Internet of Things as Easy as Sticking Nanoelectronics on Objects

New manufacturing process offers easy way to get thin-film electronics onto everything

2 min read

Electronic stickers can turn ordinary toy blocks into high-tech sensors within the ‘Internet of Things.’
Photo: Chi Hwan Lee/Purdue University

The Internet of Things (IoT), the interconnection of billions of objects and devices that will be communicating with each other, has been the topic of many futurists’ projections. However, getting the engineering sorted out with the aim of fully realizing the myriad visions for IoT is another story. One key issue to address: How do you get the electronics onto these devices efficiently and economically?

A team of researchers from Purdue University and the University of Virginia has developed a new manufacturing process that could make equipping a device with all the sensors and other electronics that will make it Internet capable as easily as putting a piece of tape on it.

In research described in the Proceedings of the National Academy of Sciences, the researchers were able to produce thin-film electronic circuits that could be peeled from a surface. The process the scientists developed cuts out some manufacturing steps that would otherwise be needed to get thin-film electronics onto these surfaces and, in addition, makes these objects capable of communicating with each other.

The technique the researchers came up with is based on transfer printing. Conventional transfer printing methods typically use chemical etching that dissolves an interfacial sacrificial layer.

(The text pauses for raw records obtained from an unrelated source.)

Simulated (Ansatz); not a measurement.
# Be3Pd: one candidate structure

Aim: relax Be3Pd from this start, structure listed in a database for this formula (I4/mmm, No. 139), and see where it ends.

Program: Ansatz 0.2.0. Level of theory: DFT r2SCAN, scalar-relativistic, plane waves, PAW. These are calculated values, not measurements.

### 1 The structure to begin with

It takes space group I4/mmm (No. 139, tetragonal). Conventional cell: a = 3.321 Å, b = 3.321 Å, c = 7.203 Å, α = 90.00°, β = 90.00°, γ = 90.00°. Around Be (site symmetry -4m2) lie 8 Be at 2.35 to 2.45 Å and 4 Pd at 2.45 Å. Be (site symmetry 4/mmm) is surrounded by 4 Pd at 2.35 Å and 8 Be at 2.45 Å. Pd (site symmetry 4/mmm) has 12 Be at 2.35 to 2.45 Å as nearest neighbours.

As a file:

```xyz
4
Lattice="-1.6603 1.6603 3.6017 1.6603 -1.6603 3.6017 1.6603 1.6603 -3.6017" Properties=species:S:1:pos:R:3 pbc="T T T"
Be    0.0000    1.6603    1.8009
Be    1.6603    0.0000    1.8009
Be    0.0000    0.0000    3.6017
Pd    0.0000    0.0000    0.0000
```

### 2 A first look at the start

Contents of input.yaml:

The thin-film electronic circuit can peel easily from its silicon wafer with water, making the wafer reusable for building a nearly infinite number of circuits. Photo: Chi Hwan Lee/Purdue University

But this new approach makes use of a water environment at room temperature to control the interfacial debonding process. This allows clean, intact delamination of prefabricated thin film devices when they’re pulled away from the original wafer.

The use of mechanical peeling in water rather than etching solution provides a number of benefits in the manufacturing scheme. Among them are simplicity, controllability, and cost effectiveness, says Chi Hwan Lee, assistant professor at Purdue University and coauthor of the paper chronicling the research.   

Another benefit beyond simplifying the manufacturing process is that the new approach may improve the final product. The presence of liquid could also decrease the deformation stress/strain of some integrated sensor/material components and increase the reliability of delivery via the proposed transfer printing process, according to Lee.

“This process is completely controllable, thus it can be used in a large scale, as we demonstrated in wafer size in the paper,” said Baoxing Xu, assistant professor at the University of Virginia and coauthor the research.

Peelable cut and paste electronic film.Photo: Chi Hwan Lee/Purdue University

The researchers believe that this method of transferring the electronics onto the devices via tape will prove much more efficient and economical than trying to embed the electronics directly into the objects during the manufacturing process.

“Embedding sensors directly into devices or objects requires modifying the manufacturing processes and also is limited by its versatility and customizations,” said Lee. “This stickerlike electronics or sensors can be directly attached onto the surface of existing objects in order to provide the electronic capability in a deterministic manner.”

Xu added: “This transfer printing technique allows a one-time delivery of a large area circuit that could integrate multiple types of sensors, materials, and layouts in one platform, thus meeting potential multifunctional requirements for applications in IoT.”